On the length of a story

May 22, 2015

There’s been a bit of to and fro via The Guardian recently about fantasy novels and short stories. Firstly Damien Walter wrote this pile of bollocks about how publishers need to stop encouraging big fat fantasy multi-book series. Then Natasha Pulley responded with this bullshit about how fantasy just can’t be done in short books, and especially not in short stories. I do wish people would stop trying to proscribe what the rest of us like to read and write.

You know what? A good story is exactly as long as it needs to be or it’s not a good story. Simple as that. If that means a fat book trilogy, or a ten book mega-series, or one thin novel or novella, or a short story, it doesn’t matter. A good story is good because it’s told in the right amount of space it needs. A really good story is made from great ideas, wonderfully written, using exactly the time and space required.
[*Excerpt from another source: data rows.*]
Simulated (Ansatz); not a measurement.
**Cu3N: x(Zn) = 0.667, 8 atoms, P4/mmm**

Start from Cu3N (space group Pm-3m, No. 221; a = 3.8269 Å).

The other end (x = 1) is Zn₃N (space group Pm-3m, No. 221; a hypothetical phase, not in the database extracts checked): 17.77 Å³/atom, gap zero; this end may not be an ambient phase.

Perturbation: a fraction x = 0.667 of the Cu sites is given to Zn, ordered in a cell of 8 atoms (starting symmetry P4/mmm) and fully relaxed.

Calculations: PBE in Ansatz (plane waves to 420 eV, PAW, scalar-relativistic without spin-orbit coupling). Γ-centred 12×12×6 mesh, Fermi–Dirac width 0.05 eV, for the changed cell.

Sure there are plenty of rubbish, bloated books out there and loads of short stories that fall flat. But even the shite stuff has found its niche if its successful, because people are reading and enjoying it. If people are reading and enjoying something, get the fuck off your high horse trying to tell those people that they should be reading and enjoying something else.

Ellen Datlow, a living legend among short fiction editors, posted on Facebook about the second article I linked above and here’s what she had to say:

As a short story editor who has been reading and publishing sf/f/h stories for over 35 years, I’m astounding [sic] at the author’s ignorance. There are hundreds of brilliant, effective, imaginary world short stories that have been published and continue to be published. I don’t know how someone who claims to have taught a class in short fiction can claim that “That means that there is an incredibly narrow taxonomical window in which short fiction can be recognised as fantasy at all. What we recognise as fantasy is long. Sometimes really long.” Even if your definition of fantasy was valid (and it isn’t), you’re dead wrong.

I agree with Ellen 100%.

On the subject of longer series, to use my own recent books as an example, The Alex Caine Series is (so far) roughly 300,000 words spread fairly evenly over three books. Each book is not especially fat, but each one is a fast-paced dark fantasy story. All three contain details of a bigger arc that tells a bigger story. That’s what I like to read mostly – standalone books that also contribute to a larger ongoing story in series. That’s why I write them. But I also enjoy and write standalone novels, and novellas, and short stories. One day I might write a fucking great three million word epic if I think the ideas therein are good enough.

There are big series out there where each book is the same size as my entire Alex Caine trilogy. Peter F Hamilton writes single novels bigger than some big fat series! And all those things are good. We need that variety. I love to experience a glorious, dense, richly detailed series, then read an anthology of amazing, tight fantasy short stories. I like standalones that aren’t in series. I love novellas. But I only like any of those things if they’re good, and being good or bad is not predicated solely on their length. It’s predicated on being a good story, well told. Some yarns are too long or too short for my taste. I might wish they would get to the point more quickly, or delve more deeply into their world and story. But it’s not the length alone that dictates quality or validity. And I know my taste is vastly different to the tastes of many others, and their taste is equally valid. Even if they’re wrong.

You know the old adage – it ain’t the size that matters, it’s what you do with it.

So stop telling people what to read and publishers what to publish. Put all your energy into sharing the stuff that you think is good, regardless of length. Help the cream rise to the top and let the rest take care if itself.